20th Anniversary of the LA Rail System and where we go from here

So, the Blue Line is 20 years old this past week. The LA Times had a story that prominently featured comments from my colleague, Jim Moore, and his pragmatic assessment of where we are. In some respects, the rail in Los Angeles epitomizes the falling productivity numbers in transit overall. Here’s a selection:

According to figures from the Federal Transit Administration, the MTA had about 497 million passenger boardings in 1985, when the agency did not have any rail service. As the rail program developed during the 1990s, the figure bottomed out at about 375 million boardings by 1996. The boarding numbers includeFoothill Transit, which broke off from the MTA in 1989. Transit use finally met or slightly exceeded the 1985 level in 2006 and 2007, but dipped to about 487 million in 2009, largely due to the recession. Rubin and Moore noted that the MTA has not been able to increase its market share even though the population of Los Angeles County has increased roughly 20% since 1985. Rubin and Moore said the MTA had a 50-cent bus fare in 1985, which was subsidized by Proposition A, the county’s first sales tax to help pay for transportation projects. The low fare fueled a rapid rise in transit use in the early 1980s. In 1986, they said, bus funding from Proposition A was shifted to rail projects, initially for the Blue Line. With the subsidy gone, the basic, one-way bus fare rose by 35 cents and ridership dropped by about 47 million that year. Today, the basic transit fare is $1.50.
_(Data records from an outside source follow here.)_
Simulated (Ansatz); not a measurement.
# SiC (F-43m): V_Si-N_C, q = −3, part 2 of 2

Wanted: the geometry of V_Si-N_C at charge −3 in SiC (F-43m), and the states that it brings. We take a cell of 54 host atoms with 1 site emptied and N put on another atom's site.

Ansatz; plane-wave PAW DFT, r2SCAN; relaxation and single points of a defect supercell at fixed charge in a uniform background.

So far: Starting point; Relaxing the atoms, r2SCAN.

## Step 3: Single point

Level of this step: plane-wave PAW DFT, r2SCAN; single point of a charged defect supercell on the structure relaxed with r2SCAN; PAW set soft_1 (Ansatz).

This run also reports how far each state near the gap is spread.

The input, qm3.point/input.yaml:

link: L.A. officials to mark 20th anniversary of Metro Rail system – latimes.com

It’s hard to disagree with much here, but I am going to. First, where they are right–the transit productivity numbers are falling, and that’s a real problem when we want to rationalize public investment. There are things that might turn this around, like a longer price spike for gasoline, but right now, our investments in transit appear to be diminishing in returns for Los Angeles, and we do not want that.

One of my intellectual debts to Tom Rubin and Jim Moore derives from the last point in the paragraph: the need to keep transit fares low and affordable if we want people to use the system, whatever the technologies the system is made up of.

Their point I can’t quite sign off on: that we’d have more passengers now had we forgotten about investing in rail and simply gone with the strategies noted above: more bus service (frequency), lower fares. I don’t think we can know that. It’s a very hard assessment. We don’t know what we’re trading off there, really. The faster, line-haul functions of rail transit do provide service quality improvements over longer distances. BRT innovations are still pretty new. If Moore and Rubin are right, it might be that there would be more users with access to fewer destinations; while this isn’t necessary the end of the world, it would be somewhere less than we imagine the optimum possible with many riders having near ubiquitous access throughout the region. That said, we might not be able to afford the optimum given budget constraints, and they could be right: we hit way lower than the reasonable sub optimum.

But for all we really know, the counterfactual for transit today–without rail–could also be one where we have even fewer passengers than we do because we didn’t add the line-haul improvements of the rail. With lower fares and better bussing we’d have more passengers than without those improvements, but I don’t think we can know empirically that those improvements would have caused productivity to fall less than the route we went.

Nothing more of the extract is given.